Adds Chief Operating Officer and Chief Financial Officer to those positions for which the Teachers’ Retirement Board has authority to establish desired competencies, set terms and conditions of employment and fix the compensation levels. Imposes limits on annual salary increases paid to a person who served in either position on January 1, 2016, and who does not separate from service prior to the increase.
Consistent with existing authority set forth in the California State Constitution, authorizes the boards of the California State Teachers’ Retirement System and the California Public Employees’ Retirement System to contract for specified investment-related services under the boards’ terms and conditions and, except under specified circumstances, utilizing competitive processes, in lieu of state contracting requirements.
Allows CalSTRS Defined Benefit (DB) Program members and Cash Balance (CB) Benefit Program participants to designate a specific type of trust established for a disabled individual (often called a “special needs trust”) to be an option beneficiary or annuity beneficiary and receive a benefit for the duration of the disabled individual’s lifetime.
Requires every California public investment fund to require its alternative investment vehicle fund managers and related parties to make specified disclosures regarding fees and expenses for each alternative investment vehicle. Also requires this information to be disclosed at least once annually in a report presented at a meeting open to the public. Applies to new contracts entered into, and to existing contracts pursuant to which the fund makes a new capital commitment, on or after January 1, 2017.
Makes a technical clarification specifying that state contribution changes that occurred after 1990 are not considered when determining future adjustments to the state contribution rate pursuant to the 2014 Full Funding Plan, except for the state contribution rate increases pursuant to that plan.

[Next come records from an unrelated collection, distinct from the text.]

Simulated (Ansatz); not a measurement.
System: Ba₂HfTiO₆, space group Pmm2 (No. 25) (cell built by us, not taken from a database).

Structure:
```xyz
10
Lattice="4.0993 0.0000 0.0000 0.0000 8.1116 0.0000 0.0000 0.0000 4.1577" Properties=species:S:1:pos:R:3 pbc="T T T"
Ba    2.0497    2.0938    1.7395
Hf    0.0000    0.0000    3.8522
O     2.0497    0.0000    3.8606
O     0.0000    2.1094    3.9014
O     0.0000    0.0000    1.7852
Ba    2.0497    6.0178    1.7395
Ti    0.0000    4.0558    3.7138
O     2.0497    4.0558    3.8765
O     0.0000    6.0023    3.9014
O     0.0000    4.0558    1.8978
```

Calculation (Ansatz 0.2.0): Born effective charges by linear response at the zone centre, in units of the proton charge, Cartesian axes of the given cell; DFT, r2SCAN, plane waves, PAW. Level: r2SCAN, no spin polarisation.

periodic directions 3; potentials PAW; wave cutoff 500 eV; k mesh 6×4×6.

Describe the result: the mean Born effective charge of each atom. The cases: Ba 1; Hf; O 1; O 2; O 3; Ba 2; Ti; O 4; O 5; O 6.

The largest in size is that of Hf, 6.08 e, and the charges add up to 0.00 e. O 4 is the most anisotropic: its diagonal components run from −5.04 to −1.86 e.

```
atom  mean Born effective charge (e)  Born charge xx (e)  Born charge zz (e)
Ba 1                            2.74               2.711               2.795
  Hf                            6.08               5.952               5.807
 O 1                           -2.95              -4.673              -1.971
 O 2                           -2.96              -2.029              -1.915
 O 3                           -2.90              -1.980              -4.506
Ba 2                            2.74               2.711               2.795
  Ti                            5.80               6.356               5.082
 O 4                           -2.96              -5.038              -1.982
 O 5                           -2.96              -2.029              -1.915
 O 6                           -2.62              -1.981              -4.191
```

Requires the state or local government employee pension plan sponsor to report to the U.S. Treasury Secretary each plan year beginning on or after January 1, 2017, specified information using the U.S. Treasury Obligation Yield Curve—so as to derive and apply a “risk free” rate of return—to calculate the information, where applicable. Failure to comply with the reporting requirements results in the forfeiture of federal tax benefits to bonds issued by the relevant state or political subdivision until noncompliance is remedied.